Oil at $35 is Economic Poison for Some Exporting Countries, But Good for U.S. Investment

by Ship & Bunker News Team
Monday April 11, 2016

Oil at $35 per barrel has been cited as the right price to make shares of U.S. explorers worth buying, but a prominent analyst says it is also the level that will cause chaos for the economies of various global oil producing countries.

Speaking on Bloomberg Television, Iain Reid, head of European oil and gas research for Macquarie Group, said, "We're going to see, probably before we see large scale bankruptcy, one or two of the major export countries getting into significant trouble."

He went on to note, "We've already seen credit downgrades for countries such as Brazil and Azerbaijan, and I think at $35 we'll see more of these – and that's why they're panicking at the moment."

Indeed, included in Geopolitical Futures' list of the 10 countries worst hit by the overall export crisis are Organization of the Petroleum Exporting Countries (OPEC) members Saudi Arabia (whose recent proposal to sell a portion of Saudi Aramco "gives us a sense of how badly the regime needs cash," according to geopolitical forecaster George Friedman); and Nigeria ("Its budget has been slashed but still assumes that oil will settle at $38 a barrel, which doesn't look realistic now," says Friedman).

Of the five countries he considers to be the most vulnerable to economic havoc in the foreseeable future, Friedman includes Azerbaijan, whose fiscal break even oil price per barrel he points out is $93.60 - a rate he calls "a threat" to the sustainability of the former Soviet republic's economy.

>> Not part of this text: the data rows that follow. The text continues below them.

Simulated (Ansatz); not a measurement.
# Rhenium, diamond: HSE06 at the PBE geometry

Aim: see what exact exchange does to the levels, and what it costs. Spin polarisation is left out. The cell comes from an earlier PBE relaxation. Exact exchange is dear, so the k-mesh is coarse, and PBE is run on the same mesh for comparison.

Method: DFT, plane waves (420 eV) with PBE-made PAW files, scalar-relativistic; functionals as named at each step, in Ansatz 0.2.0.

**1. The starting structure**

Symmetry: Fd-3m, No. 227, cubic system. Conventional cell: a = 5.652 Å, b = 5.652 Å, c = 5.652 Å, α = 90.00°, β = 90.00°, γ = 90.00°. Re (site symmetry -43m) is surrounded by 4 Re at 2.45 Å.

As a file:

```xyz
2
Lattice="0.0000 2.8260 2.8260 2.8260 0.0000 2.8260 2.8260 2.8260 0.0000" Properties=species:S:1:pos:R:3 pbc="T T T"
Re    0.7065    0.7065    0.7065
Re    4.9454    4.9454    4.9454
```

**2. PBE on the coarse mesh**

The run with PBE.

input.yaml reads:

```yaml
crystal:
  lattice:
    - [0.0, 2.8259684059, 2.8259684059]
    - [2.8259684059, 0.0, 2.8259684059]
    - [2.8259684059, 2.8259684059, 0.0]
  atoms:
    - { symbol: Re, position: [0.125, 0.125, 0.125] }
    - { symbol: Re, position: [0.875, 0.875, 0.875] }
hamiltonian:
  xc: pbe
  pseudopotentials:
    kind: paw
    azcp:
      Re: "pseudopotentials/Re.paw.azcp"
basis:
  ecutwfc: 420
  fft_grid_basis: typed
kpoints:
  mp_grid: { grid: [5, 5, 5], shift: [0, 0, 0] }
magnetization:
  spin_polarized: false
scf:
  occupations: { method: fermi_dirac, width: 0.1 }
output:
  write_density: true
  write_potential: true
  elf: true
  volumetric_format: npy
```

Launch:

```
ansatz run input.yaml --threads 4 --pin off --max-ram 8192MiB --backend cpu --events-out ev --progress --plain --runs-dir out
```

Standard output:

Still, Brian Singer, analyst for Goldman Sachs Group Inc., believes $35 will deter a rebound in shale output from occurring too early, keep the behaviour of U.S. companies unchanged, and help lift West Texas Intermediate to $55 to $60 a barrel in 2017: "We view our second-quarter 2016 oil outlook as an idealistic Goldilocks scenario," he wrote in a report.

"We would use volatility to add to positions of shale productivity winners and the next rung down."

RBC Capital Markets recently disclosed its conviction that the oil-driven economies of Algeria, Iraq, Libya, Nigeria, and Venezuela will collapse if the oil market doesn't soon stabilize.